Entropy is defined as $E(-\log(P(x))$. We know it is bounded by $\log(r)$ when $r$ is the size of alphabet.
Defining the second moment as $E(\log^2(P(x))$, how to show it is bounded?
Entropy is defined as $E(-\log(P(x))$. We know it is bounded by $\log(r)$ when $r$ is the size of alphabet.
Defining the second moment as $E(\log^2(P(x))$, how to show it is bounded?
On
Because you asked for some solution using Jensen's inequality (is this homework?), here is my attempt:
$$E(\log^2p(X))=\sum_{i=1}^rp_i\log^2\frac{1}{p_i}$$
Let's use natural logarithms. Now, $\log^2(y)$ is concave in the range $y \ge e$. Let's divide the full support in two sets of "high and low probabilities", $R_L$ and $R_H$, such that $i\in R_L $ iff $p_i^{-1} \ge e$ , or $p_i \le e^{-1} \approx 0.368\dots$. Let $|R_L|=r_L$, $|R_H|=r_H$, $r_H+r_L=r$, $P_L = \sum_{i\in R_L} p_i $, etc.
Then we can apply Jensen to $R_L$
$$ \sum_{i \in R_L} p_i \log^2\frac{1}{p_i} = P_L \sum_{i \in R_L} \frac{p_i}{P_L} \log^2\frac{1}{p_i} \le P_L \log^2 \left(\sum_{i \in R_L} \frac{p_i}{P_L}\frac{1}{p_i} \right) = P_L \log^2 r_L/P_L$$
To bound the other term, we note that in $e^{-1} \le x\le 1$ :$$x \log^2 x \le \frac{1-x}{e-1}$$
Then
$$\sum_{i \in R_H} p_i \log^2 p_i\le \frac{r_H}{e-1}\left(1- \frac{P_H}{r_H}\right)\le \frac{r_H}{e-1} (1- e^{-1})=\frac{r_H}{e}$$
Hence $$E(\log^2p(X)) \le \frac{r_H}{e} + P_L\log^2 \frac{r- r_H}{P_L} $$
This could be further worked on, considering that $r_H \in \{0,1,2\}$ (so $r_H/e < 1$), and that $P_L \le 1- r_H e^{-1}$, but it gets rather messy.
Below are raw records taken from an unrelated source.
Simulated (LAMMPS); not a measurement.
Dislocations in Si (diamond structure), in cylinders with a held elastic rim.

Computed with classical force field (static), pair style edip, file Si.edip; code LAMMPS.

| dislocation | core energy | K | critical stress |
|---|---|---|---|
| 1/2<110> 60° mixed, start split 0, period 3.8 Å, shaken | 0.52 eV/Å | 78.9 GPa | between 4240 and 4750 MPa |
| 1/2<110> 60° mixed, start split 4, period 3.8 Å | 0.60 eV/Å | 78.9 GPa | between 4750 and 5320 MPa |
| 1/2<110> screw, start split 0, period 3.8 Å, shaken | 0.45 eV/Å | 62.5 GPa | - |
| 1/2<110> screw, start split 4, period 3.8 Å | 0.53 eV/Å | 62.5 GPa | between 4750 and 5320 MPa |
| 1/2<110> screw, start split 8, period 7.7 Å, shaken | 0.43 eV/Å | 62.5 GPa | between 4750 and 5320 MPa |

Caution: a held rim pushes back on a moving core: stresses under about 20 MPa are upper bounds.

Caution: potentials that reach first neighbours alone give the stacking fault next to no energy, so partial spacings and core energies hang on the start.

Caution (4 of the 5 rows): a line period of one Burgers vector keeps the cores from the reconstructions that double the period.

The function $u:p\mapsto p\log^2p$ is nonnegative and bounded by $u^*=4/\mathrm e^2$ on $[0,1]$ hence a first easy upper bound is that, for every random variable $X$ taking at most $r$ values, $$ E(\log^2p(X))=\sum_{i=1}^rp_i\log^2p_i\leqslant ru^*=4r/\mathrm e^2. $$ To refine this, one can follow the proof of the classical entropy bound, since one tries to maximize $$ \sum_{i=1}^ru(p_i)\ \text{under the constraints}\ p_i\geqslant0,\ \sum_{i=1}^rp_i=1. $$ Using Lagrange multipliers method, one sees that the optimal $(p_i)$ are such that $u'(p_i)$ does not depend on $i$. Since $u':p\mapsto\log^2p+2\log p$ is decreasing from $u'(0)=+\infty$ to $u'(1/\mathrm e^2)=0$ then decreasing to $u'(1/\mathrm e)=-1$ then increasing to $u'(1)=0$, $p_i$ can take at most two values.
The one value case is clear since then $p_i=1/r$ for every $i$. In the two values case, both values are in the interval where $u'\leqslant0$, that is, in $[1/\mathrm e^2,1]$, and at least once $p_i\geqslant1/\mathrm e$ hence the sum of the $p_i$ is at least $(r-1)/\mathrm e^2+1/\mathrm e$, which is $\gt1$ for every $r\geqslant6$.
All this shows that, for $r\geqslant6$, the optimal distribution is such that $p_i$ does not depend on $i$. Thus, $p_i=1/r$ for every $i$. Thus, for $r\geqslant6$, the optimal uniform upper bound (reached by the uniform distribution) is $$ E(\log^2p(X))\leqslant\log^2r. $$ The cases $2\leqslant r\leqslant5$ can be solved directly. For example, when $r=2$, the maximal value is reached when $p_1$ and $p_2$ are $\frac12(1\pm\sqrt{1-4/\mathrm e^2})$, hence, numerically, when $r=2$, $$E(\log^2p(X))\leqslant0.56288.$$ Note that this best uniform upper bound is $\gt\log^22$.
When $3\leqslant r\leqslant5$, the maximal value is reached when $p_i=1/r$ for every $i$, hence the upper bound $\log^2r$ holds. Finally, the only exceptional case is $r=2$.